THIS morning’s announcement that Carillion has sunk, while widely anticipated in recent weeks, still comes as a bitter shock.
That it couldn’t convince lenders or the government to step in, despite
being entirely intertwined with the successful building and running of
crucial social and economic infrastructure of this country, shows how
sorry a state of affairs this had become.
It suggests there is even more wrong with Carillion’s balance sheet than has been publicly revealed.What is definite, though, is that the pain is only just beginning. Expect many more smaller, specialist companies to follow Carillion in going under. Their crime? Signing up to work for Carillion, possibly against their better instincts.
When the company extended its payment terms to 120 days in 2013, a senior manager described it to me as “an accounting trick, to retain cash”, but insisted suppliers were on board and that it was about expanding, rather than protecting Carillion.
It would continue to use its suppliers’ cash to make acquisitions, like a majority stake in Ask Real Estate in 2016, despite being burned by deals such as buying Eaga to try to take advantage of the doomed Green Deal and Feed-in Tariffs.
Consider this from the CN100: Balfour Beatty was in a similar, sorry state in recent years. It has undergone pain, shrunk in terms of bids and managed to get back to a stable footing.
Balfour Beatty cut its directors’ remuneration from £5.61m to £2.72m in its most recently filed accounts. Carillion increased it from £2.72m to more than £3m.
Last year, Carillion’s bosses took steps to ensure bonuses were sufficiently protected.
Did its leaders know then that the balance sheet was getting out of hand? Its debt and pension liabilities had been talked about in industry circles for more than a year before its first profit warning came out.

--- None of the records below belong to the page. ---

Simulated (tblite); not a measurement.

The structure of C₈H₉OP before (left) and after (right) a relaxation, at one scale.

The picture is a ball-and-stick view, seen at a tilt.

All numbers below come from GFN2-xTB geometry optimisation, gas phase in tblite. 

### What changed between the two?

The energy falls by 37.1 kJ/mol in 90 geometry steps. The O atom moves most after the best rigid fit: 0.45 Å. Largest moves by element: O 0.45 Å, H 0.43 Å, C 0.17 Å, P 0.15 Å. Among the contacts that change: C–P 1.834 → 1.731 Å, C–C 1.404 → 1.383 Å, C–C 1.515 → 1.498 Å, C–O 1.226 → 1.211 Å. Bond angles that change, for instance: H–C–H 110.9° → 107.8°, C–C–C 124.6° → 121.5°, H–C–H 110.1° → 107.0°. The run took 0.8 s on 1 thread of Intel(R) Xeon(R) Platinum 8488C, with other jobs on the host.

The company extended its use of the controversial reverse factoring method for its supply chain later in 2013, due to what it described at the time as “high demand” from its supply chain, despite rivals gleefully slamming the move as unethical.
Bizarrely, the government of the day distanced itself from what Carillion was doing at the time, but took matters no further. It told CN at the time that government “does not encourage the use of supply chain finance to extend payment terms”.
That Carillion updated the market about the strength of its balance sheet, just months before the crisis unfolded, is unforgivable and has rightly led to an FCA investigation.
Today, tens of thousands of direct employees and tens of thousands employed by subcontractors are scrambling for information, for jobs and for answers.
It should not have come to this.
So what exactly did the government know? And why has it seemingly taken years to get to the point where Carillion’s management eventually admitted defeat?
Calls for public investigations are often made these days, and generally with good reason. This will be a watershed moment for the construction industry and a public investigation is required. The industry needs answers.
For now though, there are many good people who will need jobs and many specialists contractors who will be fretting about survival.
It is a bleak day for this industry, which must learn from Carillion’s mistakes and show solidarity more now than ever before.